Glass ceiling: An unacknowledged barrier to advancement in a profession, especially affecting women and members of minorities.
As my Communication in Organizations course approaches week eight, I find myself learning about concepts such as glass ceiling. Some of these concepts are easy to remember; yet, other concepts prove tricky. It has been nearly a year since I stumbled on a tidbit of knowledge that has helped me tremendously in remembering vocabulary. I reckon it will prove just as useful to other students alike.
A plain mind will try to memorize a definition, such as that of glass ceiling, through sheer repetition. A mind fueled on creativity, as if it were colored in with a set of highlighters, will resort to a different tactic of memorization. How does this method of the creative mind work then? Taking a case such as glass ceiling, to remember this definition I pictured a made-up Willy Wonka scene. In it, Willie Wonka, Charlie, and Verruca Salt (the squirrel girl) are standing in the glass elevator. Verruca Salt is pushing the very top button on the elevator panel; ‘up and out’. There is a paradox at play; every time Verruca tries pushing the ‘up and out’ button the elevator wouldn’t budge. It is only when Charlie tries pushing the button that the elevator begins going up. On the surface, this powerful visual serves as a metaphor for describing the glass ceiling phenomenon. Yet, below the surface a much more powerful event is taking place.
A brain exercise, no surgical gloves required:
Picture a spiderweb in your mind. Now picture that someone has scattered a handful of loose sprinkles onto the spider web. You know, the kind of sprinkles you would decorate a cake with! These sprinkles represent what we call ‘nodes’. A node is an individual concept. When we activate one of these nodes, we are automatically activating related nodes (the sprinkles) in the rest of the spiderweb. The process of activating these related nodes is called spreading activation.
If we are trying to learn a new concept but have no other related nodes to tie the definition of the concept to, it becomes increasingly difficult to understand and recall that definition. However, when we can tie this new definition to bits of knowledge (nodes) we already possess, it becomes much easier for us to recall the new node.

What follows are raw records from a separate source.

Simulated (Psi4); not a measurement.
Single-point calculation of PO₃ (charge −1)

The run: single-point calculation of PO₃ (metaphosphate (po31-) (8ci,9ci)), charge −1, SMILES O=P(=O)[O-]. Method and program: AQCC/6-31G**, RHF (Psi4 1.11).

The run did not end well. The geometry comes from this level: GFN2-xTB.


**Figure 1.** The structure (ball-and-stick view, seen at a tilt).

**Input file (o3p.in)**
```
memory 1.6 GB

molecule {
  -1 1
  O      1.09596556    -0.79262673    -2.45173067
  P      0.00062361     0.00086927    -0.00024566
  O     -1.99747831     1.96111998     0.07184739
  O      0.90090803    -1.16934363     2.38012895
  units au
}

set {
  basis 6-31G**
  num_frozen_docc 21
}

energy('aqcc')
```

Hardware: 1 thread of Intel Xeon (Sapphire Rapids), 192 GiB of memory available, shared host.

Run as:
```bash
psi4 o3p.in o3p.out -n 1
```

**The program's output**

In our little analogy above, Verruca Salt, Charlie, the glass elevator, and the series of events are all nodes. When we connect the glass ceiling concept to these nodes, little wires in the brain start to form between the nodes (forming a spiderweb-like structure). Essentially, by high jacking your brains natural hard drive to your advantage you are able to remember things easier and can reduce your study time down remarkably!
If you have read this far I have clearly caught your attention and you are probably secretly figuring out what else you can do with this knowledge (or you’re a student trying to figure out how to do as little studying as possible). If you’re the first of these two you should consider learning about the memory palace technique. Who knows, maybe you’ll become a memory world champion someday!